The age of convergence in technology is certainly upon us, better cameras are coming to cellular phones, better media players are already there, and now GPS navigation capabilities are becoming mainstream. The stand-alone technology gadget/device is becoming a niche rather quickly.

Android, the free open-source cellular operating system developed by Google, is taking off by leaps and bounds this year, with several high profile phones on tap on high profile networks, such as Verizon (VZ), AT&T (T) and T-Mobile in the US. The platform, which recent research has predicted, could overtake the popular Apple (AAPL) iPhone in market-share over the next few years, needs applications like Google Navigator to be exclusive on enticing handsets in the months to come. The Momentum is building for Android and Google is keeping the fire lit with its Navigation application.

The only problem for investors, Google doesn't want to charge for anything but advertising! In all likelihood however, this is the next step in Navigator's life cycle, and Google can continue its march into dominance of the mobile ad industry, just as it has trounced the competition in search.

Disclosure: Author owns GOOG

20 October, 2009

Apple's Earnings Aftermath

By now the news media has digested the rock-solid quarter from the Steve Jobs-led-innovative bunch in Cupertino, so now its time for the experts to weigh in. First, here's a simple recap of Apple's (AAPL) quarter.

$1.67Billion in profits ($1.82/share) on $9.87Billion in revenue, which compares to $7.9Billion in revenue and $1.14Billion in profits ($1.26/share) a year ago. Considering the street was anticipating $1.42/share, with a whisper number in the $1.60s/share, this is quite the professional thrashing. Even the highest estimate on the street was left in the cold in the $1.70s.

The real kicker here however is when Apple accounts for iPhone sales right away and not under the subscription method. In that instance the company earned $2.85Billion on sales of $12.25Billion. Clearly this company can not be priced based on P/E valuations.

Now for the sales figures.
3.05Million Macs (A new quarterly record)
10.2Million iPods
7.4Million iPhones

All impressive in their own right, considering iPods are by all accounts supposed to be dying off, and iPhone 3GS supply was limited most of the quarter. I'd speculate Apple wants to stock up for the Christmas season now as it steps into its newest market, China. The 3Million Mac number is most impressive, as the company beat its previous quarterly record by 400,000 units, and its not even the Christmas season yet.

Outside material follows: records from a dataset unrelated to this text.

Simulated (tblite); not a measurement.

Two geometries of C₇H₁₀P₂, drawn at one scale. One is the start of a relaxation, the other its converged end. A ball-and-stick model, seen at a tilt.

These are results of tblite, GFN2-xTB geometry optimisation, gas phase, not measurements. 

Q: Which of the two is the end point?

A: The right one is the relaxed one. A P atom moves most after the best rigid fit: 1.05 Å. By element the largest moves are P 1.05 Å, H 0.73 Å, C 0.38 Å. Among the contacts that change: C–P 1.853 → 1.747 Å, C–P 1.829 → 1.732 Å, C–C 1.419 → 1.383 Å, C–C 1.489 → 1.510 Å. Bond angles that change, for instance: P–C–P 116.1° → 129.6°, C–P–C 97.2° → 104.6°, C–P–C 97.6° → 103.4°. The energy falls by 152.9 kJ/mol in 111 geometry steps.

Apple has just also announced 2 new iMac desktops, starting at $1200 a newly redesigned entry-level MacBook at $1000, and 3 models of the Mac Mini, setting one of the up to be a home media server type device. This refresh of the desktop line is sure to spur holiday sales into a segment that has been stagnant for sometime as laptops dominate computer sales. In what's still considered a recessionary environment, Apple stands out as a testament to quality, design, innovation and marketing power. The quarterly performance definitely can't be argued with.

The pros had their say before the quarter and the market had its say boosting shares to all time highs over the $202 mark. What do the pros say now? Higher price targets and upgrades galore!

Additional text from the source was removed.